As previously communicated to you, Belden proposes to acquire 100% of the fully-diluted outstanding Digi common shares for a price of $13.82 per share in cash at closing. This price represents a 35% premium over Digi’s trailing one month volume-weighted average price (“VWAP”), a 37% premium over Digi’s trailing thirty-six month VWAP and a 25% premium over Digi’s share price of $11.05 on Thursday, November 10, 2016. The offer represents an implied enterprise value of $242 million, representing a premium of 54% to Digi’s enterprise value of approximately $158 million on Thursday, November 10, 2016 and a 10x EBITDA multiple based on EBITDA of $24 million implied by the high end of guidance provided by Digi to its shareholders on October 27, 2016. We believe the proposal recognizes the significant strategic value of a combination of Digi with Belden and reflects a significant premium to the value that Digi could achieve on a standalone basis.

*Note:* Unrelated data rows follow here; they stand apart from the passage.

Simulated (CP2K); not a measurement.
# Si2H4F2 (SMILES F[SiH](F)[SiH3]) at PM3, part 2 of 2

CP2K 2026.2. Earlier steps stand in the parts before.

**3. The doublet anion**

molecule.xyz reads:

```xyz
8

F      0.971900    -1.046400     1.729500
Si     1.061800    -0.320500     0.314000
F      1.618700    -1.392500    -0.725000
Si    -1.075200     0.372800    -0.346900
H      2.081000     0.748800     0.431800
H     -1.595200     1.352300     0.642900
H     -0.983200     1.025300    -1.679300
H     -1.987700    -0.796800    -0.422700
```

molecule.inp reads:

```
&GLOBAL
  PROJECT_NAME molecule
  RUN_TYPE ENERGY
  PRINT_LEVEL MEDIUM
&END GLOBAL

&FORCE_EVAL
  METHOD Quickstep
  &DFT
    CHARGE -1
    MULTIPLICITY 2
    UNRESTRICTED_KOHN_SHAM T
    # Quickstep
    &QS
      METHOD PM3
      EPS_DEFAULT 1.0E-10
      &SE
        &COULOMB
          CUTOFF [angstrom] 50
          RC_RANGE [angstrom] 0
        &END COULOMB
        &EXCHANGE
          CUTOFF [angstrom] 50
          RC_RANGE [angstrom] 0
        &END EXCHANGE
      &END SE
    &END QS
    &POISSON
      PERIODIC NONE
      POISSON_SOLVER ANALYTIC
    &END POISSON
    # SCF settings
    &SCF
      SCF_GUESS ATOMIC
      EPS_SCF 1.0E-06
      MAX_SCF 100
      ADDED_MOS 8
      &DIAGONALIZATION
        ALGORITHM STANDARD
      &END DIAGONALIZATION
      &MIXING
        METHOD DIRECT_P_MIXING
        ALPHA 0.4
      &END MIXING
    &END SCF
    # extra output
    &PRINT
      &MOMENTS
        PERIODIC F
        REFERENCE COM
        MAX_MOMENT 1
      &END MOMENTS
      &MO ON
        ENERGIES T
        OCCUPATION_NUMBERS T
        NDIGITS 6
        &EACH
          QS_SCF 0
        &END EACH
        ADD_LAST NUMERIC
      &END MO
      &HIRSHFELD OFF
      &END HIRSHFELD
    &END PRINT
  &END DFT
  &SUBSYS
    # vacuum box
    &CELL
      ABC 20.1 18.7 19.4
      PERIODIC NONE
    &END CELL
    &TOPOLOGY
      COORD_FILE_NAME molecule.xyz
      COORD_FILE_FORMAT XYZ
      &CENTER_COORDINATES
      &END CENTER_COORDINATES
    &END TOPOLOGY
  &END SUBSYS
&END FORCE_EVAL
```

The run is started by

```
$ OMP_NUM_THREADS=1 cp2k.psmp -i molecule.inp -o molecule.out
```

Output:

The acquisition would be fully funded with existing cash reserves. Therefore, the transaction would not be subject to any financing contingencies.

Given our knowledge of Digi and our historical collaboration, we are prepared to swiftly complete confirmatory due diligence and negotiate a mutually acceptable definitive agreement in parallel with due diligence. Closing the proposed transaction would be subject to the receipt of standard regulatory approvals, such as Hart-Scott-Rodino anti-trust filing requirements, and any required shareholder approvals. We have engaged Guggenheim Securities as our financial advisor and Lewis Rice as our legal advisor to assist us in this transaction.

As we have continually communicated, we stand ready to work with you to bring this value-enhancing transaction to fruition. Our senior management team and advisors are prepared to meet with you and your representatives at any time to discuss the proposal in more detail.

We look forward to your prompt and favorable reply.

Yours sincerely,

John StroupPresident and Chief Executive Officer

This Proposal is neither a legally enforceable contract nor a binding offer to enter into a contract. It does not contain all matters upon which agreement must be reached for any proposed transaction and does not constitute an offer or commitment on our part to submit a definitive proposal at a future time. A binding agreement will result only from the execution of a definitive written agreement not yet negotiated or executed by the parties.